There is a solution of 50 gm Pb(NO3)2 & 75 ml boiled water.If the solution is taken to the temperature at 20°c then what quantity of Pb(NO3)2 will come out from the solution if the solubility of Pb(NO3)2 in water at 20°c is 54.
To determine the quantity of Pb(NO3)2 that will come out of the solution, we first need to calculate the maximum amount of Pb(NO3)2 that can dissolve in the given volume of water at 20°C. This maximum amount is called the solubility.
The solubility of Pb(NO3)2 in water at 20°C is given as 54 grams. This means that at 20°C, 54 grams of Pb(NO3)2 can dissolve in 100 ml of water.
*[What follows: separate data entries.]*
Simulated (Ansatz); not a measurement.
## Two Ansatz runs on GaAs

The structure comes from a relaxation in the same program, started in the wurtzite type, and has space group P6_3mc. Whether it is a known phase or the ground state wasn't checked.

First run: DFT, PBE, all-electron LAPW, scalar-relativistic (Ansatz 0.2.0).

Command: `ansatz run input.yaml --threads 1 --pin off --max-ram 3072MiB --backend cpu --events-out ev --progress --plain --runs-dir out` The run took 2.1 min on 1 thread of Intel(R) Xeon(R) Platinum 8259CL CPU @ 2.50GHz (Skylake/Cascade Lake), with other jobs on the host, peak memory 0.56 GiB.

To find the amount of Pb(NO3)2 that can dissolve in 75 ml of water, we will use the concept of proportion:
54 grams -> 100 ml
x grams -> 75 ml
To solve this proportion, we can use cross-multiplication:
54 grams × 75 ml = 100 ml × x grams
x = (54 grams × 75 ml) / 100 ml
Now, let's calculate the value of x:
x = (54 grams × 75 ml) / 100 ml
x = 40.5 grams
Therefore, at 20°C, the maximum amount of Pb(NO3)2 that can dissolve in 75 ml of water is 40.5 grams.
Since the initial solution contains 50 grams of Pb(NO3)2, which is more than the maximum solubility of 40.5 grams, we can conclude that 40.5 grams of Pb(NO3)2 will come out of the solution when it is cooled to 20°C.